New research from Redis has revealed a serious issue in AI systems: trying to improve precision in RAG (Retrieval-Augmented Generation) models can actually reduce their overall accuracy.
Many companies fine-tune embedding models so they can better understand small differences in sentences. For example, “the dog bit the man” and “the man bit the dog” look similar but mean completely different things. This ability is called compositional sensitivity.
But here’s the problem: when models are trained to catch these differences, they lose their ability to retrieve correct information across broader topics. The research found performance drops of 8–9% in smaller models and up to 40% in mid-sized models already being used in real systems.
This becomes even more dangerous in advanced AI systems (agent-based pipelines). One small retrieval mistake can lead to a chain reaction of wrong decisions and outputs.
The reason behind this is how embedding models work. They compress sentences into points in a mathematical space. Similar-looking sentences often end up very close — even if their meanings are opposite. When you train the model to separate such sentences, it uses up space that was originally helping it find relevant information more broadly.

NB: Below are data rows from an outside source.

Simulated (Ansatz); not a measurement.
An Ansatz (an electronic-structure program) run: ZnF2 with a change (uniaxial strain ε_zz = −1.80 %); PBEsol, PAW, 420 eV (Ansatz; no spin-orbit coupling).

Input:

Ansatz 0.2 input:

The study also showed that common solutions don’t fully fix the issue:
- Hybrid search (keywords + embeddings) fails because both sentences use the same words
- Reranking methods improve scores but miss meaning differences
- Cross-encoders are accurate but too slow and expensive
- Memory-based systems still depend on retrieval, so the problem remains
The recommended solution:
Instead of relying on a single system, use a two-stage approach:
- Stage One (Recall): Quickly fetch a wide set of relevant results using embeddings
- Stage Two (Precision): Use a smaller, smarter model to carefully check meaning and remove wrong matches
This approach performed best in catching errors that other systems missed, though it does add some delay (latency).
What it means for companies:
RAG is still useful and widely used, but it’s not perfect. Businesses need to understand that improving one area (precision) can harm another (retrieval quality). For high-risk fields like legal or finance, adding a second verification step is becoming necessary.